I'm looking at this question and the solution given and I understand it, but I'm unable to see where I'm going wrong.

The question states that there are $k$ equally frequent colors and we do not know $k.$ We examine four smarties and notice that they are red, green, red, orange. We wish to find the maximum likelihood estimate $\hat{k}$.

The solution given is that $$\text{lik}(k) = \frac{(k-1)(k-2)}{k^3} $$ since we are looking at the probability that the second and fourth color differs from the first and the third is equal to the first. This can easily seen to be maximized when $\hat{k} = 5$.

My issue is why we are looking at the probability that the second colour and fourth are different from the first.

If we instead look at the probability as the probability of seeing R, G, R, O given there are $k$ colours then the likelihood function is just $$\text{lik}(k)=\frac{1}{k^4}$$ since all sequences of colours are equally likely. This is maximized when $k=3$ as there must at least be 3 different colors.

I can sort of see that I'm going wrong somewhere as my answer is independent of the sequence we get, but where exactly am I going wrong? And why is the correct interpretation to ignore the actual sequence we get and only look at the differentiation between the colors?

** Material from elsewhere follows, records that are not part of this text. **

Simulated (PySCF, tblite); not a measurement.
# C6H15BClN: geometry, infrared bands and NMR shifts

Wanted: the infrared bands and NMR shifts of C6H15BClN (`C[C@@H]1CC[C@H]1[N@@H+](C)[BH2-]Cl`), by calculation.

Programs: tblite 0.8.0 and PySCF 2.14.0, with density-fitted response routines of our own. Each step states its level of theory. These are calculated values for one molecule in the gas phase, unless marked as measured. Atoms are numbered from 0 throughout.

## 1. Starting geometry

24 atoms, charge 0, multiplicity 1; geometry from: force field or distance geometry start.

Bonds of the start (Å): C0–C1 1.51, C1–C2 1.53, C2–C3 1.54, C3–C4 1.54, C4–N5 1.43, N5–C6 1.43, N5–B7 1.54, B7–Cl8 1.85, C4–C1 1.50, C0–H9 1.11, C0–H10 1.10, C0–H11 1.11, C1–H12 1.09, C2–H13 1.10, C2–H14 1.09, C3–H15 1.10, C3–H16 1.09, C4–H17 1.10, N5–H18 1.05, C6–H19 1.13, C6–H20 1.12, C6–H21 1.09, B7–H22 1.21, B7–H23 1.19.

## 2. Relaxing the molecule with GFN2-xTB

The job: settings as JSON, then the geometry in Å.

EDIT: I'm trying to reimagine a question with $k$ being the maximum positive integer allowed and we see a specific sequence 3, 1, 3, 7. In that case I believe my interpretation would probably be correct. So it must have something to do with the fact that colors aren't ordered, but I'm not able to convince myself exactly what the issue is.


Solution 1:

We know in advance that there is at least one color. Thus when we observe the color of the first one we are seeing an event of probability $1,$ regardless of what $k$ is.

The larger $k$ is, the more probable it is that the second differs from the first. That probability is $(k-1)/k.$

The larger $k$ is, the less probable it is that the third is the same as the first. That probability is $1/k.$

Then the probability that the fourth differs from the two colors observed so far is $(k-2)/k.$